Founded in 2013, the Sunrise Movement formed to put political pressure on elected officials to take action on climate change. Since then, the group has organized demonstrations on the national and local level, including a Nov. 13, 2018 sit-in in Speaker Nancy Pelosi’s office. Among other things, the group advocates for a Green New Deal, a bill that would address climate change and economic inequality. The movement’s Bay Area branch was launched July 2017.

Frontrunners in the Democratic presidential race Joe Biden, Bernie Sanders, Elizabeth Warren and Kamala Harris have all spoken out in support of a climate debate. Tom Steyer, who entered the race on July 9, supports immediate executive action on climate change.

“I said on day one I would declare a state of emergency on climate because in fact if we don’t start on day one, we will miss the window to keep control of the situation,” Steyer said in an interview with Winged Post at the DNC meeting. 

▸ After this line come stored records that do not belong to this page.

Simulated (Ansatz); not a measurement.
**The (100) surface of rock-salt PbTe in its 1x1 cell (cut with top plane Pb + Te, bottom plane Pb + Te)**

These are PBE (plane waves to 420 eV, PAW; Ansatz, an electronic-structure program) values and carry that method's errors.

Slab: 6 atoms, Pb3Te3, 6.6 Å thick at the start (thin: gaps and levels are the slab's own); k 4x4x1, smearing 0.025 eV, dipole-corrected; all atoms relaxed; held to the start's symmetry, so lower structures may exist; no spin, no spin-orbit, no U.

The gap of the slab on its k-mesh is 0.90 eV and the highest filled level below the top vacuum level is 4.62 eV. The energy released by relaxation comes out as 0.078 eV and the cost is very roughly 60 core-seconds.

In a June statement, DNC chairman Tom Perez warned that allowing a climate debate would open the door to requests for other single-issue debates, which the DNC could not all honor. In a 17-8 vote and a 222-137 vote last Thursday and Saturday respectively, DNC members voted down resolutions that would have allowed for a climate debate.

While not a debate, CNN will host individual town halls on climate change for 10 of the candidates on Sept. 4.

Silicon Valley youth hold summit to organize upcoming climate strike 

The second annual Silicon Valley Youth Climate Summit was held at Quinlan Center in Cupertino on Aug. 18. Climate activists from all over the Bay Area gathered to plan the upcoming Global Youth Climate Strike on Sept. 20.

Organized in accordance with Bay Area for Clean Environment by Youth Climate Coalition  Leaders Peri Plantenberg (10) of Homestead high school, May Jiang (11) of Los Altos high school, Helen Deng (11) of Archbishop Mitty and Navya Pariti (12) of St. Francis high school, the Silicon Valley strike will be held in solidarity with climate activist Greta Thunberg and the #FridaysForFuture protesters, who started the international school strikes.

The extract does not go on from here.